Hong Kong Builder
SANITARY WORKS IN LARGE BUILDINGS
By W. C. Easdale, F. R. San.I., F.I.S.E., M.S.E., and
Donald Easdale, M.S.E., AMISE.
A Paper read at a Sessional Meeting of the Institution held at Caxton Hall, Westminster, S.W.1, on Friday, 14th October, 1938, the President, Lieut.-Col. F. C. Temple, C.I.E., M.Inst.C.E., M.I.Mech.E., F.R.San.I., occupying the Chair.
SCOPE OF PAPER.
The term "large buildings" in the title of this paper refers to large banks and other office buildings in which staffs varying in number from 400 up to 4,000 are employed. In order to keep the paper within reasonable limits, it is confined to soil and rainwater drainage and plumbing works and to special features which do not occur in ordinary domestic sanitation.
DRAINAGE SYSTEM.
Owing to the very high value of the sites of most of these buildings, every effort is made to obtain the greatest possible amount of floor space in the limited area available, with the result that, in addition to eight or more floors above ground level, two and sometimes three floors below ground level are provided. This means that the lowest floor is usually well below the level of the sewer in the street and the drains have to be suspended on walls or from floors.

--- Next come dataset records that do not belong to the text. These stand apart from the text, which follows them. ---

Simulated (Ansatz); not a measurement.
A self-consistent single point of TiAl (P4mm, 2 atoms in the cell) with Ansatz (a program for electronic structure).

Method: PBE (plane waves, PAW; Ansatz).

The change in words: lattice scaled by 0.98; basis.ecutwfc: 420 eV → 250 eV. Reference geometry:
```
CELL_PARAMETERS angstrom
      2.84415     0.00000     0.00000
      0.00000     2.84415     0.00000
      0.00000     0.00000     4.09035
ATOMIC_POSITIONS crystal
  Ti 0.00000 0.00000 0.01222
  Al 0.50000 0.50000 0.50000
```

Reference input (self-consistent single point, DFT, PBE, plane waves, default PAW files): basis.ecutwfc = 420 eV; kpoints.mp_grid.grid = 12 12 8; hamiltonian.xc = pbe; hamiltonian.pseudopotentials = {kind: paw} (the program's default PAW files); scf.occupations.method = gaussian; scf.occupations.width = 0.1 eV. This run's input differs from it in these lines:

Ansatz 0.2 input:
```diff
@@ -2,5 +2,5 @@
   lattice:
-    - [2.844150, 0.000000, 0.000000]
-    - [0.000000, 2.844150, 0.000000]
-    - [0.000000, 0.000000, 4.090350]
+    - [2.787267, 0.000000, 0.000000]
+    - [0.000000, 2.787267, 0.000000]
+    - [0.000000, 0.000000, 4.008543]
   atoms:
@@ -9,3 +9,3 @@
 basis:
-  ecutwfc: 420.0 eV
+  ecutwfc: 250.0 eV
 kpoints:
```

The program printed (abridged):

In preparing the layout of the drains, the Consulting Sanitary Engineer has to work to the preliminary drawings of the Architect and the Structural Engineer, and it often happens that the most suitable line for a drain is obstructed by a beam or by some architectural feature. In some cases a less suitable, but still possible, alternative line can be adopted, but where no alternative line is possible, it becomes necessary to ask the Architect or the Structural Engineer to make alterations in their drawings. An arch may be raised or a sub-ceiling provided by the Architect. A beam may be reduced in depth by substituting two shallow joists for one deep one, and in some cases holes have had to be cut in the webs of deep beams for the drains to pass through them. When it becomes necessary to make the connection to the public sewer before the building is completed, regard must be had to the fact that such buildings at that stage are still liable to settlement although it may be very slight. A settlement of one quarter or one eighth of an inch would be liable to crack even a cast iron drain. It is therefore desirable to provide a flexible joint on the sewer connection immediately outside the building or to insert a copper bend.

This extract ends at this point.